The 5 most impactful archaeological discoveries of 2023

This article is going to present 5 archaeological discoveries found in 2023 around the Middle East and the Mediterranean basin. These discoveries are linked to the beginnings of human civilisation. Maybe thanks to them, we will be able to answer some of the biggest questions surrounding the origins of human society.

57,000-Year-old Neanderthal “drawings” found in a French cave

In an ancient cave in the French site of La Roche-Cotard, scientists analysed hundreds of wavy lines, dots and finger flutings left on walls of this cave.

These are the oldest, identified Neanderthal markings in the world. We do not know what they mean, although historians assume that Neanderthals and other people during prehistory used to draw on cave walls strictly for artistic reasons, representing their environment.

For a very long-time historians assumed that Neanderthals were a violent, primitive people. This discovery contradicts these assumptions. As we see in the picture above, Neanderthals were able to imagine complex abstract compositions and reproduce them in a similar way to that of Homo Sapiens living at the time.

A nearly 5,000-Year-old archeological discovery in Abu Dhabi

A new discovery in Abu Dhabi that dates back to as far as 2,700-2,000 years ago, sheds light on the Bronze Age culture of Umm an-Nar.

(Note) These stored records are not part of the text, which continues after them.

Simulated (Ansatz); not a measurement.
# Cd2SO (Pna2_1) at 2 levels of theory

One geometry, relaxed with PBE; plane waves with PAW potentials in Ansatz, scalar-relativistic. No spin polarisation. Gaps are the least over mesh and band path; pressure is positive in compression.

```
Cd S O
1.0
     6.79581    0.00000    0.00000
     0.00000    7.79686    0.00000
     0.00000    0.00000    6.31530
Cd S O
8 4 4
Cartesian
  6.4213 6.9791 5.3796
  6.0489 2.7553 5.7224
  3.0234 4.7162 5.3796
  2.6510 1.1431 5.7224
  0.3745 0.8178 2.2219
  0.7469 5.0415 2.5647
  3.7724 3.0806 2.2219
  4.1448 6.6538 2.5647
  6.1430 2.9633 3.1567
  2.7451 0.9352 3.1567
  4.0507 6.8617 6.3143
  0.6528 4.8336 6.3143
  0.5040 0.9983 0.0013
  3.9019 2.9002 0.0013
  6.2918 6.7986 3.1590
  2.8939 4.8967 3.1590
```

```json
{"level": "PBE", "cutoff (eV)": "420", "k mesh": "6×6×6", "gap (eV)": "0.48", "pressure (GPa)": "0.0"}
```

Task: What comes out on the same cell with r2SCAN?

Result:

Umn an-Nar is an ancient civilisation that evolved on the island of Sas Al-Nakhl, near today’s Abu Dhabi. The island is located in between Mesopotamia and the Indian peninsula. Due to its location, the place was a central stop for traders which helped the people of the Umn an-Nar to be able to grow into a sophisticated civilisation. This discovery gives us an insight into the economic exchanges that were taking place in the Persian Gulf between Mesopotamian powers such as the Babylonian Empire and other civilisations, for example in the Indus Valley, in what is known today as India.

Recent excavations on the Sas Al-Nakhl Island, previously known as Umm an-Nar, have revealed many artefacts from ancient Mesopotamia including pottery in lined storage pits, as we see in the image below.

A lost ancient city in Iraq

A lost temple from the ancient city of Girusu was found using drone photography in southern Iraq. The ancient city of Girusu was at the centre of one of the first human civilisations, the Sumerians. The Sumerians are the first known civilisation that developed in the Fertile Crescent in present day Iraq. They are known for building extremely advanced cities such as Ur and Uruk. Also, the first human traces of writing were found there too. But this civilisation still holds a lot of mysteries, especially the significance of their religious beliefs. Thanks to this discovery many historians hope to solve some of these mysteries.

The Enimu temple was found by a team of British and Iraqi archaeologists. This sanctuary was dedicated to the god Ningirsu, the namesake of the ancient city.

A 1,800-Year-old roman city in Luxor, Egypt

A complete residential Roman city dating back to the 2nd and 3rd centuries CE was uncovered by Egyptian archaeologists in Luxor. Luxor is known for its numerous temples, but this discovery is the oldest and most important city found on the eastern bank of Luxor.

The site is composed of many residential buildings and metal workshops that produced objects such as Roman coins, pots and tools. This extraordinary discovery will help historians learn more about the impact of the Roman Empire in this part of Egypt.

Romans took control of Egypt in 30 BC, following the fall of Cleopatra, the last pharaoh. Romans imported their culture to Egypt which was a central province of the Roman Empire. Roman gods were even worshipped in Egyptian cities. This newly found city in Egypt is the perfect example of Roman influence over Egypt.

Ancient roman mosaics found near the colosseum

Another significant Ancient Roman discovery, this time closer to its origins: Roman mosaics were found on the grounds surrounding the Colosseum in the heart of the city, dating to the late Republican Age, in the last decades of the second century BCE.

It shows typical roman patterns that were used for decorative purpose. Since most mosaics in Rome did not last till today, this discovery is extremely precious giving us mosaics of a similar quality to those found in Pompei.